Catfish And The Bottlemen have gotten me through some tough times — including love and the loss of it. Singer Van McCann’s angsty, alcoholic love songs for post-punk revivalists have made their way over the airwaves, across the pond and into our hearts for about two years now. Riding the high of their May release The Ride, the Bottlemen stopped at the 9:30 Club in Washington a few weeks ago for one of the last stops before they head back to the United Kingdom to finish out the month.
The band’s biting guitars and McCann’s raucous voice were met by the shouts of audience members. The band has an odd dynamic with their listeners. The crowd is a lot of fangirls, screaming for the group as if they were your typical boyband à la One Direction.
But while some of the standard boyband themes are there, don’t be mistaken. They are not your typical boyband.
McCann’s lyrics reek of cigarettes and slur as if through drunken binges, and that’s what sets the group apart. Its modernization of punk rock recognizes the group’s musical roots — heavy guitars and wild performances — but slows the pace down to something more palatable to the masses. Catchy choruses and McCann’s fuck-it attitude on tracks such as “7” and “Cocoon” weave themselves into distortion and grunge, with the end product somewhere between Johnny Marr and early Fall Out Boy.
Sharp solos cut through the mix, standing out from the background noise. Guitarist Johnny Bond’s work stands out in the song “Soundcheck,” and the energy and emotion the band puts into its work shines in moments like those.

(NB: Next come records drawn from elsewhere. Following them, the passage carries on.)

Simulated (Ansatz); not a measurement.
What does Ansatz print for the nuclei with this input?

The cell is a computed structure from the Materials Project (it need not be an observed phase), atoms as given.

The band played work from both of its albums, The Ride and The Balcony. The old-but-new sound on these releases seemed to affect listeners of all ages the same, as demonstrated by the 30-something by me who sang along to every word, bouncing up and down with as much energy as the 18-year-olds I saw in the front of the crowd.
Closing in reverse fashion, the last song Catfish and the Bottlemen played was “Tyrants,” the first song McCann ever wrote — and with it, a bitter tale of a post-show hookup ends in a raucous wall of noise, ending the night on a high.